Reputation: 285
I'm learning web scraping using python.
Here is my first python code
# encoding=utf8
import urllib2
from bs4 import BeautifulSoup
soup = BeautifulSoup(urllib2.urlopen("http://www.bcsfootball.org/").read(),"lxml")
for row in soup("table", {'class': "mod-data"})[0].tbody("tr"):
tds = row('td')
print tds[0].string, tds[1].string
I'm getting error
/usr/bin/python2.7 /home/NewYork/PycharmProjects/untitled/News.py
Traceback (most recent call last):
File "/home/NewYork/PycharmProjects/untitled/News.py", line 8, in <module>
for row in soup("table", {'class': "mod-data"})[0].tbody("tr"):
IndexError: list index out of range
Can anyone help me what am doing wrong ?
And one more thing I would like to ask ...please help me to understand what is happening here exactly...
for row in soup("table", {'class': "mod-data"})[0].tbody("tr"):
Thanks !! :)
Upvotes: 1
Views: 787
Reputation: 3516
This would give you the expected result:
import urllib2
from bs4 import BeautifulSoup
soup = BeautifulSoup(urllib2.urlopen("http://www.bcsfootball.org").read(),"html")

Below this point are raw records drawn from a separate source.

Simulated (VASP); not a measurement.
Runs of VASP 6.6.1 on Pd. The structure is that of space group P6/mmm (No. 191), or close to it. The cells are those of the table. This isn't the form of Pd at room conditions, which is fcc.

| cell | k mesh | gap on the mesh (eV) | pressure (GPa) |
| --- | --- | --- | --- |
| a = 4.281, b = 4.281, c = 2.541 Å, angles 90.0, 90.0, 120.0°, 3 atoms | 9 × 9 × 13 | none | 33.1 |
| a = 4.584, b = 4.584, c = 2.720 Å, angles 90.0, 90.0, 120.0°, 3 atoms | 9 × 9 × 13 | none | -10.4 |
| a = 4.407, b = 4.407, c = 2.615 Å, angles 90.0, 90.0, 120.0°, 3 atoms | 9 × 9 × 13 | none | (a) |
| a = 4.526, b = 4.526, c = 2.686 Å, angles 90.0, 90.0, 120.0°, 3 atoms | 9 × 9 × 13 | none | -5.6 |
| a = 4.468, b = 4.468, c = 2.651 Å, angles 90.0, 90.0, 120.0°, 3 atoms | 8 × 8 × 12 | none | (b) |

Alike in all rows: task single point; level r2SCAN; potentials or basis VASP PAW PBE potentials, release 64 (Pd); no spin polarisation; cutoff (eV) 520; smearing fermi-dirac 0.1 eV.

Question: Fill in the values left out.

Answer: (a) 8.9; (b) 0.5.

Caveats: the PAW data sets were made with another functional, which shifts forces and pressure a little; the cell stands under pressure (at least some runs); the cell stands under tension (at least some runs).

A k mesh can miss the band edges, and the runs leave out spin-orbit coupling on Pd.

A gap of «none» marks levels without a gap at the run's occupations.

welcome = soup("div", {'class': "col-full"})[1] # we know it's index 1
for item in welcome:
print item.string
Upvotes: 0
Reputation: 21
The error message means soup("table", {'class': "mod-data"})
is an empty list, but you want to get the first element in this list.
You should ensure the table
element has a node using class "mod-data"
.
Upvotes: 1